I was trying to find out the total kinetic energy of a sinusoidal wave - $y(x,t) =A\sin(wt-kx)$.
The expression I got is - $KE_{tot} =\displaystyle\int_{_{A\sin(wt-kx)} }\mu Aw\cos(wt-kx)\mathrm{ds}$
which simplifies to - $\displaystyle\int{\mu Aw\cos(wt-kx)\sqrt{1+(Ak\cos(wt-kx))^2}}\mathrm{dx}$
I' stuck here with this integral : $\displaystyle\int{\cos x\sqrt{1+a^2\cos^2x}}\mathrm{dx}$ a being a constant. Please help.

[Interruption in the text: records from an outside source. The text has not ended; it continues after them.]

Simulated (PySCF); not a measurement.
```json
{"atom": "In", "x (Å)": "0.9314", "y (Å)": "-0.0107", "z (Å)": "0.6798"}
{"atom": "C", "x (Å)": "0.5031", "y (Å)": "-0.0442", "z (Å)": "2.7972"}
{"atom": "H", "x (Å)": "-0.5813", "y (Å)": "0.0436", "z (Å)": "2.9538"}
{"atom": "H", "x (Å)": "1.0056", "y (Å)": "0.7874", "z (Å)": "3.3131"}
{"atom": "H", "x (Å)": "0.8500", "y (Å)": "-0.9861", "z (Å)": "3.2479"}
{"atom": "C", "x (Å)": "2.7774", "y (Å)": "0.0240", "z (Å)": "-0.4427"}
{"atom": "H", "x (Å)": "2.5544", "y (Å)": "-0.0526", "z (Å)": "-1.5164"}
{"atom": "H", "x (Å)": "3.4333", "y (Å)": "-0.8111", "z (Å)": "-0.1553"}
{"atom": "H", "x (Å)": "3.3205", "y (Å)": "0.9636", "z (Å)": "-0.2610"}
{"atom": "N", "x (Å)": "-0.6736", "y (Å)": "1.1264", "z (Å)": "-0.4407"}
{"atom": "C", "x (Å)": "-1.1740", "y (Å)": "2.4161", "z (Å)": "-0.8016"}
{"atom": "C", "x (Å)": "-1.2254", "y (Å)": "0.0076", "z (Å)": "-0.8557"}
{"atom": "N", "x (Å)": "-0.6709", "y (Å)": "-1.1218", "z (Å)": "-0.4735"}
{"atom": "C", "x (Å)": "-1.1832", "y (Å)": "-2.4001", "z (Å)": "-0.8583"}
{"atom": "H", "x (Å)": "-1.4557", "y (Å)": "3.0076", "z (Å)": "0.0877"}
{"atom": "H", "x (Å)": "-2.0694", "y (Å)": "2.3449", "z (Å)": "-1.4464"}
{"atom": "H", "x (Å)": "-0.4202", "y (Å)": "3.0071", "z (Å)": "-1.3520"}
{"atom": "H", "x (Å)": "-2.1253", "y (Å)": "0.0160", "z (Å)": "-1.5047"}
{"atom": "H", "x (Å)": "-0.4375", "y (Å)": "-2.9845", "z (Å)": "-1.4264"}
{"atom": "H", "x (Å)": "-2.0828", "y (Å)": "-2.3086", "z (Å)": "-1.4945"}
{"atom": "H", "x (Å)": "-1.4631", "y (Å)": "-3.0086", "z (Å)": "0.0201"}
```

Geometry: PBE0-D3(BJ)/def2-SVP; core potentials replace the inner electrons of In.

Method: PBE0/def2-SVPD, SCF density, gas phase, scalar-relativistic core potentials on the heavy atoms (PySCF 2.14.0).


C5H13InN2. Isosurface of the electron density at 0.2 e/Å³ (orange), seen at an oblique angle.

If $a=0$, this problem is easily solved. Assuming $a\neq 0$, we can make the substitution $\cos^2(x)=1-\sin^2(x)$, so the integral becomes: $$ \int \cos(x)\sqrt{-a^2\sin^2(x)+a^2+1}dx$$ Let $u=\sin(x)\implies \frac{du}{dx}=\cos(x)\implies dx = \frac{du}{cos(x)}$, we arrive at $$ \int\sqrt{-a^2u^2+a^2+1}du$$ Now, we recognize we can use a trig substitution: $u=\frac{\sqrt{a^2+1}\sin(v)}{a}\implies du = \frac{\sqrt{a^2+1}\cos(v)dv}{a}$, and we also have that $v =\arcsin(\frac{au}{\sqrt{a^2+1}})$ so our integral becomes: $$ \int \frac{\sqrt{a^2+1}\cos(v)\sqrt{-(a^2+1)\sin^2(v)+a^2+1}}{a}dv$$ Simplifying using $-(a^2+1)\sin^2(v)+a^2+1= (a^2+1)\cos^2(v)$, we arrive at: $$\frac{a^2+1}{a}\int \cos^2(v)dv = \frac{a^2+1}{a}\left(\frac{\cos(v)\sin(v)}{2}+\frac{v}{2}\right) $$ Substituting back in $v =\arcsin(\frac{au}{\sqrt{a^2+1}})$, and using the fact that $\sin(\arcsin(\frac{au}{\sqrt{a^2+1}}))=\frac{au}{\sqrt{a^2+1}}$, $\cos(\arcsin(\frac{au}{\sqrt{a^2+1}}))=\sqrt{1-\frac{a^2u^2}{a^2+1}}$ and $u = \sin(x)$, we arrive at the final answer: $$ \int \cos(x)\sqrt{a^2\cos^2(x)+1}dx = \frac{(a^2+1)\arcsin(\frac{a\sin(x)}{\sqrt{a^2+1}})}{2a}+\frac{\sqrt{a^2+1}\sin(x)\sqrt{1-\frac{a^2\sin^2(x)}{a^2+1}}}{2}+ C, \quad C\in \mathbb{R}$$